In 2014, I'm switching jobs. In the course of this decision, I was asked by a former colleague, what motivated me in a position, as I've had quite a few over the years. Here's my top 5 list, starting by debunking a pretty big myth.

Money isn't everything

One of the most common misunderstandings of developers I've met over the years, is that we are in an industry that pays high salaries, and that's the reason for us being in the game. Furthermore, I've met a lot of middle-managers, who think developers are overpaid and spoiled "nerds" with no life.

During my years as a developer, I've met 5% that work as developers for the money, and 100% of those were poor developers, with basic skills and no professional integrity. The reason is, basically, that learning development purely for the money is a bad investment. Most developers with a high skillset will have invested years of sparetime into learning and perfecting their craft, years with little or no pay for the most part.

But then, what motivates developers?

1. Success and "winning" spirit

Most developers are competitive, proud people, who try to deliver the best possible result.

Feeling like a part of a team, with a clear, common goal is probably the most motivating thing for any developer. Convince them that everyone is determined on reaching the same goals, and show them what their role is in the big picture, and most of the time, they will be the ones working like crazy, while others complain about late hours.

On the other hand - being forced into writing poor, unmaintainable code, is one of the worst things you can do to a developer who loves his craft. You wouldn't ask a construction worker to build your house using the worst possible materials, while being blindfolded.

If you have limited time, cut down on features, not on "doing things the right way". Delivering a successful product in a developers mind is more than just "launching on time" - if the technical platform is not up to the standards of the developer, they will see it as a failure, on time or not.

2. Making a difference

Developers are commonly fueled by the desire to change the world. Sometimes by automating stupid, human behaviour that waste precious lives, but most commonly by the desire to make everyones lives a bit easier and pleasant.
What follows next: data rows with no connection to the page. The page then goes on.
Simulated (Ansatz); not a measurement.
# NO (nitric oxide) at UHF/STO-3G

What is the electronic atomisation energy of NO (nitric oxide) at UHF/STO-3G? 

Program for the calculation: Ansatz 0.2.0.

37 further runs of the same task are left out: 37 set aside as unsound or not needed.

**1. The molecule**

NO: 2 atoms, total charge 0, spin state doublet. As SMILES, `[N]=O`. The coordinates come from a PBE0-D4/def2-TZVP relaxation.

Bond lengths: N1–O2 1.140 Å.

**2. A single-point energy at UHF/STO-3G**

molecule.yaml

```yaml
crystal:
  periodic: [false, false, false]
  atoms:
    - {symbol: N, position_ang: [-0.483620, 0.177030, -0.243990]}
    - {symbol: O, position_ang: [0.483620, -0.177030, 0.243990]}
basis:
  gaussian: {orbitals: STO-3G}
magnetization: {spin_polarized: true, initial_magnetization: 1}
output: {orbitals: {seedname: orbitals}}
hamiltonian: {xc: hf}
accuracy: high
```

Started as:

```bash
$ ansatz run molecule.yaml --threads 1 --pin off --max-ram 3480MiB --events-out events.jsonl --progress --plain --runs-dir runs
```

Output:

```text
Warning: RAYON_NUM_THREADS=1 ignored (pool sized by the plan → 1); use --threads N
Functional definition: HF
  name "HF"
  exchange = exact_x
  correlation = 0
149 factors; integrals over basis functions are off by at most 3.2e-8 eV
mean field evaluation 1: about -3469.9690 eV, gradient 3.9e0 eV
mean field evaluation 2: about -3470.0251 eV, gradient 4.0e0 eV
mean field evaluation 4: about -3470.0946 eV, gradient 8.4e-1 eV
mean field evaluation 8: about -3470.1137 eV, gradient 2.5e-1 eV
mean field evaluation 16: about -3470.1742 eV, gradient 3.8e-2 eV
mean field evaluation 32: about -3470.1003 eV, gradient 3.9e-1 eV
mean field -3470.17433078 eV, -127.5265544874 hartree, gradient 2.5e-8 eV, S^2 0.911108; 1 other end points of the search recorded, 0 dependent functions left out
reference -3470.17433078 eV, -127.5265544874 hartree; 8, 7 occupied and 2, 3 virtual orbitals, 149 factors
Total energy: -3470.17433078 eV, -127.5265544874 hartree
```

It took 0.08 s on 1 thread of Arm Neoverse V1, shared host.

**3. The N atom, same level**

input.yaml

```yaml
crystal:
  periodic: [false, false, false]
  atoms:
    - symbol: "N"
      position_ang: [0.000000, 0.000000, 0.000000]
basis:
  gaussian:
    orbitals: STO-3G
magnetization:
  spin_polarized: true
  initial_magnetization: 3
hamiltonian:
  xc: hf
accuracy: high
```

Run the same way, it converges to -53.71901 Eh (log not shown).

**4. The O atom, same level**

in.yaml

Most of the time, a developer will choose a position based on the reach of his work: If it affects millions of people, or helps someone, they will choose it over a position that pays a bit more. At the end of the day, developers are pleasers and problemsolvers.

3. Excellent management

No micro-management. The best way to manage a team of software developers, is to present a challenge, encourage independent thinking and shield the team from any disturbances, while not getting in the way of the development process.

The worst mistake made as a manager, is probably to demean the work done by developers. Don't tell them their estimates are "way off", unless you're a developer yourself, and know how a feature should be implemented. Instead, encourage them by explaining the impact of the feature, and the difference it will make for the company, not telling them it "should be easy to implement".

4. Being heard

Developers are on the frontline, when it comes to the services and systems running the company - and they're usually the first to know when something is not working. If a system crashes after a developer pointed out the flaws or shortcomings of the platform, over a period of time, he will take it personally if noone listened to the warnings.

The most basic rule - if a developer speaks, you should listen. If more developers agree, you should act.

5. Learning and being challenged

Chances are if you're hiring a developer that have 10 years of professional experience, you can count on them having at least 2-3 additional years of sparetime invested in their knowledge, and they did that for a reason.

As developers, the world we work in keep changing. Developers need to stay up-to-date, and most will do that on their own, if the challenges of the job require it. Just don't expect a developer to stay in a position, if the tasks are the same as they were last year.

Now what?

Are you a developer? Take a look at the list, and try to figure out which points are present in your current job, and which aren't. From my own world, points #1, #2 and #5 are some of the main reasons I'm looking forward to my new job. Are you pleased with your own result?

Are you a manager? Try asking the developers how they feel about the points in this post. Are they satisfied with all points, or are some lacking?